It sounds quite like he had to (or felt he had to) include a huge amount of surrounding source code to what he fixed, based on the statistics on the site. Tell me: have you actually done much software development on a large project? I just did a check on the Haiku source code versus the generated binaries, and guess what: the source code was more than 3 times the size of the binaries! While the source code will likely zip at a better compression ratio than the binaries, it won't zip *that* much, and the source code is still very significant, even with zipping.

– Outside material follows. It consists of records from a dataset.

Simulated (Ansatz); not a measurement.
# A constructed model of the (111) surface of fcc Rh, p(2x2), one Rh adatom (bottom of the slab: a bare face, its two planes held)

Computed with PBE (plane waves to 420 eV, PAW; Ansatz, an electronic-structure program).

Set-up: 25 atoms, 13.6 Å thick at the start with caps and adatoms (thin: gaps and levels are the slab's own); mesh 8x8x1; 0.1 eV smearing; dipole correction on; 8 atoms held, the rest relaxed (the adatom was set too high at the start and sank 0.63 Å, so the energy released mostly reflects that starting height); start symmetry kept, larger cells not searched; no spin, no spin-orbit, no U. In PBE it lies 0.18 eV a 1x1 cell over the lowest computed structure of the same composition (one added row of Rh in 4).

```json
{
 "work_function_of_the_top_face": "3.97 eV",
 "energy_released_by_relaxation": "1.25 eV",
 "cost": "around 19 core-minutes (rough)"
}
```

What he *should* have done to reduce bandwidth overhead is distribute only the zipped up diffs: if someone is truly serious about using the source code for whatever reason, surely they have the ability to get the code that the diffs refer to, and apply them themselves. Perhaps I'm wrong, but that wouldn't violate the license terms, though a lot of people would be rather displeased about having to actually think about the whole thing and do an extra step ;) I wouldn't be the least bit surprised that 99% of the people demanding the source code distribution did it purely for the sake of testing his compliance with the terms of the license: most sane people that aren't overwrought about their machines getting the absolute top performance by applying compiler optimizations are satisfied with working binaries, especially if it takes a lot of time to do a build. Heck, here's a thought I love that he could have done: hired someone to copy all the source onto floppies and have those mailed via standard mail, one floppy at a time, to all those that request and pay for it ;) As long as it were "at cost" it would be perfectly valid, right??? Right??????

Reply Parent Score: 2

RE[3]: Good grief.
by zerblat on Fri 25th Aug 2006 11:14 in reply to "RE[2]: Good grief."
zerblat Member since:
2005-07-06

If the extra bandwidth cost of hosting source code was the issue, he could have used Sourceforge or Savannah or Berlios or any other free hosting solution.

Reply Parent Score: 4

Full source, not diffs
by preater on Fri 25th Aug 2006 11:30 in reply to "RE[2]: Good grief."
preater Member since:
2005-08-31

What he *should* have done to reduce bandwidth overhead is distribute only the zipped up diffs: if someone is truly serious about using the source code for whatever reason, surely they have the ability to get the code that the diffs refer to, and apply them themselves.

No, you have to distribute complete source. This is covered in the GNU GPL FAQ:

http://www.gnu.org/licenses/gpl-faq.html#DistributingSourceIsInconv...

Charging $4.95 for a download of binaries and source was OK though.

I don't see why Cipherfunk could not just include a written offer for the source along with the binary-only download he made available for i386. Is an extra few KiB of text really that much more painful to host?